I caught up on my pod queue today, listening to a handful of TED radio hours. One was about Growing Up; how to go from childhood to a productive and happy adult.
I am not going to point any fingers here, since 1) I don't have children and 2) there is no reliable research
Suffice to say that in the perspective of one of several dimensions there are two parenting approaches: Over protection or Not.
The further back we go in time the less overprotected the general child was. I guess most people reading this have childhood experiences of pain, of blood, of adventure and exploring, maybe even of electrical shocks, powertools, broken limbs and concussions, if not of driving a full sized car before reaching the age of10.
And yet, we are all still here and we are good people; healthy, productive, curious, even happy. Somehow most of today's parents were NOT overprotected and yet they seem to think that that wasn't an important determinant to who they became. Instead many seem determined to deprive their children of the freedom and learning that un-adultered exploration leads to - thinking that their prodigy won't become deprived by it.

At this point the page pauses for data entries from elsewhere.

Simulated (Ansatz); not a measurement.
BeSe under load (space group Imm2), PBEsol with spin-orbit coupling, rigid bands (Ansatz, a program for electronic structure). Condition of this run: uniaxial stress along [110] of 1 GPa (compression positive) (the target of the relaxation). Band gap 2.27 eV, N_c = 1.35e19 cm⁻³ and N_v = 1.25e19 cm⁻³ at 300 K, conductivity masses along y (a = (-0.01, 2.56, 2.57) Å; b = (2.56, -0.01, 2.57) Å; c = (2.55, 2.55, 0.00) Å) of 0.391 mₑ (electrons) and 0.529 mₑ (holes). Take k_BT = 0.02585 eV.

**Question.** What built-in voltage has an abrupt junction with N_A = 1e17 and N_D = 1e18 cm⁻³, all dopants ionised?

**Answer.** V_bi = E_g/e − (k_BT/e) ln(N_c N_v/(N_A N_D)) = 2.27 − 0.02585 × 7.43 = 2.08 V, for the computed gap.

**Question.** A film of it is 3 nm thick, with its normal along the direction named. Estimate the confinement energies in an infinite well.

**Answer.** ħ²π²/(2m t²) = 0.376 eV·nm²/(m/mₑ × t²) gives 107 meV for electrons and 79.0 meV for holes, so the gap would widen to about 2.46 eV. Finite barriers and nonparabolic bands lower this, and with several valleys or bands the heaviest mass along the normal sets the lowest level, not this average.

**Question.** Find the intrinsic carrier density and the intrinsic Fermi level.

I had 6 concussions before turning 18 and then 2 not long after. I found a loaded gun (albeit an airgun, but still with hour-glass shaped lead bullets) when I was 7. I rode my bike down a slide, blindfolded. I probably blead every day, at least every week. I climbed to the top of 15m (50 ft) trees unsupervised and hung from my knees. I got into fist fights... All before turning 12. I regularly took my bike 20km to a friend's house outside the city. I ran away from home when I was 7 and brought my 5-yr old brother with me. The plan was to sleep in some bushes a couple of kilometers from home. At around the age of 9, I got lost alone in the archipelago in a very small boat in bad weather. We threw rocks on each other. And I burned myself: on the stove, on burning sticks, on melted sugar, on firecrackers...
I survived. Not only that, I never even broke a bone. What's more, I learned a lot about the human condition, about ballistics, about consequences, about reasoning, about the difference between merely scary and actually dangerous.
I'm afraid today's children only learn that adults are supposed to drive you to soccer practice, piano lessons and make sure you are always comfortable and satisfied. Most of course grow out of this apathy, but I can't shake the feeling they still have lost some important life lessons.
In Sweden we call overprotective parents for "curling" parents, since they, just as in ice curling, run before you and polish the ice to make a perfect and safe path. That is the absolutely worst kind of parenting I can think of (except physical and sexual abuse).
What do you think? Were you overprotected or did you bleed? Do you think kids should be left more to their own devices, that living quarters don't need "child-proofing"?
The famous Danish child psychologist Jesper Juul says you shouldn't praise and raise your child, you should "just" be a loving and interested witness. Rather than grading and judging (good, bad, nice) you should be a role model and a witness (that looks fun, I don't dare do that, It's too dangerous for me, do you like drawing, thank you for the picture, was it fun to draw?).
I don't know. I don't have children.
Also, I think your innate personality will emerge sooner or later no matter your upbringing (except extreme abuse). However, I agree with Juul that you stand a better chance developing your self-esteem if you are not constantly judged and thus primed to perform for others and seek praise. If constantly judged (you are so good, so pretty, fantastic drawing, strong, fast...) you can end up in the self-confidence trap, where you think your worth lies in your actions and performance, rather than in yourself. The latter is self-esteem and I think you develop that much better if your first 5 years are interestingly witnessed and loved, rather than judged, curled, prohibited.